I never knew that Georgia and Wisconsin were the only two states that required SAT or ACT scores for admission to two-year colleges. Now, it looks like it'll be only Wisconsin:
Georgia is looking to lure more high school students into college with a pilot program that waives SAT or ACT scores as a requirement for admission to many of the state's two-year and smaller four-year colleges...The experimental program was spurred by three developments, said Daniel S. Papp, the University System of Georgia's senior vice chancellor for academics and fiscal affairs:
• A Board of Regents recommendation to increase access to higher education in the state, particularly at two-year colleges...
• A national study showed that Georgia and Wisconsin were the only states that used the admissions tests at two-year colleges.
• An analysis of academic performance concluded a student's high-school grade-point average was a more accurate predictor of a college freshman's grades in two-year colleges than the student's SAT or ACT scores.
"If the SAT or ACT doesn't add anything to our decision regarding who to admit at our two-year colleges, then why require it?" Papp said.

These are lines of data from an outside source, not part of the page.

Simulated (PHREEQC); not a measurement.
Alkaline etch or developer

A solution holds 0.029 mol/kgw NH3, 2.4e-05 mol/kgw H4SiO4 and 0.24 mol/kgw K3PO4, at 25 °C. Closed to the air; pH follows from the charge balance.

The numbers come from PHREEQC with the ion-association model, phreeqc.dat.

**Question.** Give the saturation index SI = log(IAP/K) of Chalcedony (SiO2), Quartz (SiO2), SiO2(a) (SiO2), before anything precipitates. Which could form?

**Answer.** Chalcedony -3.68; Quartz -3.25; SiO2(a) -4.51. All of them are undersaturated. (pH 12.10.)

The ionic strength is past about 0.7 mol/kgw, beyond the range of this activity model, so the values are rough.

Why, indeed? I'd be more interested in asking the question of why it doesn't add anything over and above grades, since it usually does (to my knowledge). Certainly, the SAT loses predictability when the college class is relatively homogenous, so if the typical two-year college freshman class is of a fairly narrow range of ability, the SAT would have less predictive power. I think it's certainly possible that many of the high-SAT folks go to four-year colleges, even if they have mediocre grades.
Also, two-year college courses could be fairly similar in structure and to high-school courses, so there might be a higher correlation than you see with four-year colleges.